Conglomerates By Victor Sage 3 min read

Wesfarmers delivered a solid FY25 with revenue rising 3.4% to $45.7 billion and net profit after tax up 14.4%, driven by strong performances in Bunnings and Kmart. The company announced increased dividends and a proposed capital return, while navigating challenges in its lithium business and ongoing cost pressures.

  • Revenue up 3.4% to $45.7 billion
  • Net profit after tax increased 14.4% to $2.9 billion
  • Strong sales and earnings growth in Bunnings and Kmart
  • Lithium refinery ramp-up causes losses in WesCEF segment
  • Proposed $1.50 per share capital management distribution subject to approval

Robust Retail Growth Anchors Group Performance

Wesfarmers Limited reported a resilient full-year performance for FY25, with consolidated revenue climbing 3.4% to $45.7 billion and net profit after tax (NPAT) surging 14.4% to $2.9 billion. The retail powerhouses Bunnings and Kmart Group were key contributors, leveraging their strong value propositions and productivity initiatives to drive sales and earnings growth despite a challenging economic backdrop.

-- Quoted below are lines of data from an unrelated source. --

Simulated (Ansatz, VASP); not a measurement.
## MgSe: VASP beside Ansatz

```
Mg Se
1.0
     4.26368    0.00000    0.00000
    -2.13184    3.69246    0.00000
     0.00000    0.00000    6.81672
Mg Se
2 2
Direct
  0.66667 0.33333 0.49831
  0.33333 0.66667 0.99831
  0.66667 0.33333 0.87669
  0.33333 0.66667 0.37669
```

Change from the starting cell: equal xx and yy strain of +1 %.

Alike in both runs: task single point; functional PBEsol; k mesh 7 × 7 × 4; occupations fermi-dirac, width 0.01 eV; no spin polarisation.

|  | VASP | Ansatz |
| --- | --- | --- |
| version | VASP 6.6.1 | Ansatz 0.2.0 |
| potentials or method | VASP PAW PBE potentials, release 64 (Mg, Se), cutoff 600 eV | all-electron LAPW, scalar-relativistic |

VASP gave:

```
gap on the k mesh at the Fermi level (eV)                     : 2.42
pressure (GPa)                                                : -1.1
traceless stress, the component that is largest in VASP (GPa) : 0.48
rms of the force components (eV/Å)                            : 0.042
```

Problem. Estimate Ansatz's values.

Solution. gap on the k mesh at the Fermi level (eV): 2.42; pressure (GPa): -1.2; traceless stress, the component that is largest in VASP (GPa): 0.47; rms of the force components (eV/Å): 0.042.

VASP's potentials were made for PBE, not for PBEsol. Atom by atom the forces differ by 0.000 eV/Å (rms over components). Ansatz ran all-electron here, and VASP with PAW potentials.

Bunnings sustained its market leadership with a 3.3% revenue increase to $19.6 billion, underpinned by its everyday low price strategy and expanded commercial offerings. Meanwhile, Kmart Group grew revenue by 2.9% to $11.4 billion, benefiting from digitisation efforts and integration of Kmart and Target systems, alongside the rollout of its new Plan C+ store format.

Mixed Fortunes in Industrial and Chemicals Segments

The Wesfarmers Chemicals, Energy and Fertilisers (WesCEF) division faced headwinds, reporting a 9.3% decline in earnings to $399 million, largely due to subdued lithium prices and ramp-up costs at the newly completed Kwinana lithium hydroxide refinery. Despite these challenges, the refinery achieved a significant milestone with its first product in July 2025, signaling a transitional FY26 as production scales over the next 18 months.

Industrial and Safety experienced a slight revenue dip of 1.2% amid restructuring efforts aimed at resetting cost bases and improving customer service. The sale of Coregas for $770 million, completed in July 2025, marked a strategic portfolio action to sharpen focus on core businesses.

Sustained Investment in Growth and Sustainability

Officeworks and Wesfarmers Health divisions delivered solid growth, with Officeworks increasing revenue by 3.8% and Wesfarmers Health by 5.5%, driven by network expansion and enhanced omnichannel capabilities. The Group continued to invest heavily in digital transformation, AI, and retail media networks to enhance customer experience and operational efficiency.

On sustainability, Wesfarmers reported a 9.3% reduction in Scope 1 and 2 emissions and increased rooftop solar capacity, reflecting ongoing commitment to climate resilience and ethical sourcing. Indigenous employment parity was maintained, and women held 50% of board and leadership roles, underscoring the Group’s focus on social responsibility.

Capital Management and Outlook

Wesfarmers declared a fully franked ordinary dividend of $2.06 per share, up 4%, and proposed a capital management distribution of $1.50 per share, comprising a $1.10 capital component and a $0.40 special dividend, pending shareholder approval. The Group maintained a strong balance sheet with net financial debt stable at $4.2 billion and successfully issued a $1.1 billion Eurobond to diversify its debt profile.

Looking ahead, Wesfarmers anticipates ongoing cost pressures from labour, energy, and supply chain factors but plans to mitigate these through continued productivity and digitisation initiatives. The lithium segment remains volatile, with ramp-up costs expected to weigh on FY26 earnings. Nonetheless, the Group is well positioned to capitalize on growth opportunities in retail, health, and lithium sectors while maintaining disciplined capital allocation.

Bottom Line?

Wesfarmers’ FY25 results underscore resilience and strategic agility, but lithium market volatility and cost pressures will test its growth trajectory in FY26.

Questions in the middle?

  • How will lithium price volatility impact WesCEF’s profitability in the coming years?
  • What are the risks and timelines associated with the proposed capital management distribution?
  • How effectively can Wesfarmers leverage AI and digital investments to offset rising cost pressures?